Curling
Winnipeg Free Press - PRINT EDITION
Husband-wife Hamblin team to coach in Switzerland
Lorne Hamblin and wife Chris are off to Bern, Switzerland.
THEY'VE coached Team Canada to a world junior championship.
And now they've been asked to do something even more ambitious for Team Switzerland -- guide them to Olympic gold in Vancouver next February.
The husband and wife team of Lorne and Chris Hamblin have been hired by the Swiss Curling Federation as the country's new national coaches, making the Morris couple just the latest in a long line of Canadians to have been hired to teach other nations how to curl Canadian-style.
"We've been hired as co-coaches," Lorne Hamblin said this week. "We're going to be working with all the Swiss teams, all the time. We'll be working a lot outside of Canada and we'll be travelling a lot with the teams to bonspiels this fall and then through the winter and into Vancouver.
"It's going to be a lot of time outside of Canada, but also a lot of time here too."
The Hamblins have been tireless curling volunteers and both have long curling resumés. They're perhaps best known, however, for helping pilot a 2002 junior men's team that included their sons David and Kevin all the way to a world junior championship.
The Hamblins got the Swiss job after seeing the vacancy posted on a Manitoba curling website run by Resby Coutts, www.thecurler.com. They interviewed last November and then were formally awarded the positions earlier this month.

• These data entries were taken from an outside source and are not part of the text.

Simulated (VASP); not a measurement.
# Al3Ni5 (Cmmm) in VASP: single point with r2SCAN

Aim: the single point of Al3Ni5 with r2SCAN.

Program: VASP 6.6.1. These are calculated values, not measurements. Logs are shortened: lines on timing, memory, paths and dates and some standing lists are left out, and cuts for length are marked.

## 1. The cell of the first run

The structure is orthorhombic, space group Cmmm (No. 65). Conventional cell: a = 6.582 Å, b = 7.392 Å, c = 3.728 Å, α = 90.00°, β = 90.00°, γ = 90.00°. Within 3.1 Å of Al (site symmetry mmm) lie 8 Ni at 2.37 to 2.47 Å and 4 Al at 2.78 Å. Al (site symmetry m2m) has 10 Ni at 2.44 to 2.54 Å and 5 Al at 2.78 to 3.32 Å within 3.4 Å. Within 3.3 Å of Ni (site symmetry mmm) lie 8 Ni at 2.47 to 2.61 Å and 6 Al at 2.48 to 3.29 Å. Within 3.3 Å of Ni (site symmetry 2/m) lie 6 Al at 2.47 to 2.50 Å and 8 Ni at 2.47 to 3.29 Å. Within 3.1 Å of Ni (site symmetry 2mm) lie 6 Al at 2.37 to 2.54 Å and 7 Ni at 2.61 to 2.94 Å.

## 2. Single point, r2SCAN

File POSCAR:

In addition to hands-on experience in curling coaching, the Hamblins also currently have the distinction of being the only curling coaches in Manitoba with Level 4 coaching certification, something they obtained only recently after a gruelling process. (Connie Laliberte, high performance co-ordinator for the Manitoba Curling Association, is also in the process of obtaining her level 4 certification.)
"It was two years of night school at the U of W," Hamblin explained. "And then we had to defend a thesis."
The Hamblins head to Europe in the footsteps of such fellow Manitoban curlers as 1984 Brier champion John Helston, who was the national coach for the Denmark curling program in Turin in 2006.
There has been rumblings within Canada's curling community in recent years about all the Canadians being poached by other nations to teach them a sport Canada dominates internationally.
Those rumblings became louder in the past two years with the meteoric rise of China's Bingyu Wang, who won gold and silver at the women's worlds in the past two years respectively since retaining Quebec's Dan Rafael as the team coach.
Hamblin said he and his wife only wanted a chance to coach at a high level and the Swiss opportunity came along before any other. "If there had been similar opportunities in Canada," says Hamblin, "we would have pursued that. But there weren't."
The Hamblins will be based in Bern. They have a contract for the 2009-10 curling season that will see them coach the Swiss men and women at both the Olympics and world championships. Their status will be reviewed at the end of the winter.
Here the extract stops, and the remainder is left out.